Grumpy Cat’s Worst Christmas Ever (2014)
Lifetime got into the Grumpy Cat (RIP) business big-time with this one, in which Aubrey Plaza plays the frowny cat who, after being repeatedly passed over at the pet store, discovers she can magically communicate with a young girl named Crystal. The two team up to rescue a kidnapped dog from the store in a surprisingly action-packed adventure. It’s simultaneously not nearly enough plot and an awful lot of plot for a movie built around a cat whose whole thing was just looking kinda pissed off.
Cosy casting: Letterkenny’s Tyler Johnston puts in an appearance.
A Bramble House Christmas (2017)
When a dying father leaves the family inheritance to his nurse, the family gets suspicious and his son travels to Bramble, Oregon to recover the $US100,000 ($138,820) in question. Naturally, romance is soon in the frosty air, and we learn that it was all an elaborate plot from beyond the grave, and that the son was disinherited precisely so that he’d come and marry the nurse he’d never met. Which is, of course, “charming” and “delightful,” not “cruel” or “an arguable case of elder financial exploitation.”
Cosy casting: Stargate and Cedar Cove alum Teryl Rothery plays the perfectly named Mable Bramble.
The titular city of Northpole is a bustling metropolis (well, a TV movie budget-level metropolis) that’s home to Santa, Mrs. Claus, all the elves…and possibly Jesus? We don’t get to see the whole thing. Regardless: it’s dying. Powered not by fossil fuels but by the spirit of Christmas, things there are going downhill fast. Fortunately there’s at least one kid who understands that the holiday (and the city) can be saved if only he can convince his teacher to make a move on his mum. Hook-ups being, of course, the reason for the season.
Cosy casting: It’s TV and movie favourites all the way down: Robert Wagner, Jill St. John, Dermot Mulroney, Saved by the Bell/90210 alum Tiffani Thiessen, and beloved fraudster Lori Loughlin.
Poinsettias for Christmas (2018)
Low-stakes is the name of the game with these movies. We’re here to chill out for the holidays, not deal with world-shattering consequences. Even in that vein, though, the problem faced here is pretty chill. A woman is forced to return to her hometown (of course) to figure out why the poinsettias on the family farm aren’t turning quite the shade of red that people kinda like. Turns out (spoiler!) tall buildings are blocking the starlight that makes them thrive, which may or may not reflect current scientific thinking on plant coloration.
Cosy casting: NYPD Blue alum Sharon Lawrence; Dukes of Hazzard/Smallville star John Schneider.

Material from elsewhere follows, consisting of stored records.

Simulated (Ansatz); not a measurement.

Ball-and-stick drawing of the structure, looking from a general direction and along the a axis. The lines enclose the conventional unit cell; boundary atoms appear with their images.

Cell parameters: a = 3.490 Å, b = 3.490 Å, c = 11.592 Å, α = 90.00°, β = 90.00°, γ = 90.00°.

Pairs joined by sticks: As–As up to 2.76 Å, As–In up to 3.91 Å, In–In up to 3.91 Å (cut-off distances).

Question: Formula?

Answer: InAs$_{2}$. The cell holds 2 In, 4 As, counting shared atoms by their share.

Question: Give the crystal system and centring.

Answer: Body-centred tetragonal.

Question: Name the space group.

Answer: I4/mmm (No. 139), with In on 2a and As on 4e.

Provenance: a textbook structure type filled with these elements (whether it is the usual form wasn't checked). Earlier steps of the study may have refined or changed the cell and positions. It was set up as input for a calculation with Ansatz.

A Karate Christmas Miracle (2019)
Buckle up, this one’s quite a ride: After a kid’s father disappears during a mass shooting on Christmas Day (you heard me), the boy comes up with a list of things that he can personally do to ensure that his dad will return the following Christmas, one of which involves becoming a karate blackbelt. If you think that the natural lesson here would be about grief and acceptance, you are a fool and a Christmas movie neophyte. It’s actually about how you can absolutely bring your dad back from the dead if you’re just willing to work hard enough at karate.
Cosy casting: Cobra Kai’s rugged sensei Martin Kove is the perfect seasoning here.